Debbie Nathan

Sex pol, borders, Mexico, Yiddish, my camera

Debbie Nathan

Tchotchkobama


This summer I was at the Carnavalet, a museum in Paris that reprises that city’s history, with emphasis on the events of 1789-1799. The coolest thing there is the collection of French Revolution tchotchkes — everything from sans culottes paper dolls to lumpily glazed plates and mugs celebrating “Liberté, Egalité, Fraternité,” as well as

Bastille Doll House

this lovely “Bastille doll house,” complete with toy guillotine that would probably decapitate a petite fille’s finger, or maybe a rat.

Amazing how social movements for centuries have inspired the popular manufacture and sale of gobs of memorial junk. It’s about shopping! But it’s the kind even Reverend Billy would like.

And now we’ve got Obamarabilia.

I was strolling down 125th Street in Harlem earlier this week on an October-magic afternoon. Outdoor vendors rule on 125th, and lately it’s hard to walk three feet without passing another winsome tchotchke dedicated to Barack. Many are crafted by people from the neighborhood. Here’s the Obama light switch plate, made by H.W. Clarke, owner of Art World of Harlem. His street stand is near Malcolm X Blvd. and he says the plates are “going like hot cakes.”

And how about this “You’re the Bomb” framed poem? It’s offered by a poet who calls himself Battery Man. He’s been street-vending his rhymes for years.

To me, this Viagra-like “Bomb” thing seemed off kilter for Obama and Michelle. (Like, what’s with the “New York” reference, when they’re from Chicago?)

I asked Battery Man and it turns out the poem originally graced a different picture. But recently he saw the Michelle-and-Barack photo and was deeply inspired to hook it up with “You’re the Bomb.”

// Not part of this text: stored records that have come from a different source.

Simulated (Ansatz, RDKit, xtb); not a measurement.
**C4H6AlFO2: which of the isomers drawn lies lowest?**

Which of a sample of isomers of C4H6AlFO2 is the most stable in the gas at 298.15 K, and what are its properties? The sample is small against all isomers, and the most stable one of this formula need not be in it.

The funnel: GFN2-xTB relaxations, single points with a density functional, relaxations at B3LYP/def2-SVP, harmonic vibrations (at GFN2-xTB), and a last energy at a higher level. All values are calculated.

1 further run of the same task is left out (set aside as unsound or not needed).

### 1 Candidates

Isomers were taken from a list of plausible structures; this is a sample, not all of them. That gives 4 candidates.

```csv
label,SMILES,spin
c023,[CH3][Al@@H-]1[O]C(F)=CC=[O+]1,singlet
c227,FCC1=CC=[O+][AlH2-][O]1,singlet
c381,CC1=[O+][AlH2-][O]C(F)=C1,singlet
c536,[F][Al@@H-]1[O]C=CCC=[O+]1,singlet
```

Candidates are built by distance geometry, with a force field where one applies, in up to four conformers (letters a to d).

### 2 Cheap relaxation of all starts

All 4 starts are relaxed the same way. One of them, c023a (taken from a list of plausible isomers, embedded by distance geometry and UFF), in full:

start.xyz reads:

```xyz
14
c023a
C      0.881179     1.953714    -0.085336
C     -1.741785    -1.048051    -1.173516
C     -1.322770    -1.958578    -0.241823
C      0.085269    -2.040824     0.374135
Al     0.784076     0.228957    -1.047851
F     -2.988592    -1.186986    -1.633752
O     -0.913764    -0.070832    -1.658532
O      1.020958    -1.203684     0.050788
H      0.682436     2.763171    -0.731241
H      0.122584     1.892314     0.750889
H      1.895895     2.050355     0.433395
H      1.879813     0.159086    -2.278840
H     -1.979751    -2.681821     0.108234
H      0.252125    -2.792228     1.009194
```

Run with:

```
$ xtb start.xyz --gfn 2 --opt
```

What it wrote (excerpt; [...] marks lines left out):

He recited the poem for me right on the street, in booming voice, declamatory pose and without missing a word or cadence. I couldn’t resist buying a copy. I love it when some person — in this case Obama — becomes so symbolically dense that his or her image overloads the conventional imagination of folk artists and craftspeople. When that happens, the image leaks out, like water from a overflowing bucket. It sloshes onto other cultural references. It’s wet and sloppy and joyful. I’m glad no one wants to clean it up.

I showed “You’re the Bomb” to my folklorist friend Emily Socolov. She had an idea: “Let’s go on Etsy.com and see what else we can find.”

Obama bowling pin

(Obama bowling pin from Etsy.com)

Etsy.com is a site where craftspeople sell their labors of love. It’s way better than CafePress, because you can do a lot more on it than just decal things onto teeshirts or mugs or buttons. On Etsy you make things out of popsicle sticks or wires or dough or thread or any damn thing. Etsy has a product-search engine, so I keyed in “Obama,” “Palin” and “McCain.”

Obama crochet doll

The latter two have only a couple dozen pages of products for sale. Obama has more than a hundred. I looked at all of them, which took awhile but was like visiting a 2008 Olde Curiosity Shoppe. If Obama gets elected and responds to the needs of the kind of people who made these tchotchkes, he’ll probably get 100,000 more and some will end up in his future Presidential Library.

Plaid "Illinois" pillow from Etsy.com

Obama briefcase

Van-Go-Bama

Michelle Obama (a la Frida Kahlo?)

Or in a folk art museum, along with works by Howard Finster and Grandma Moses.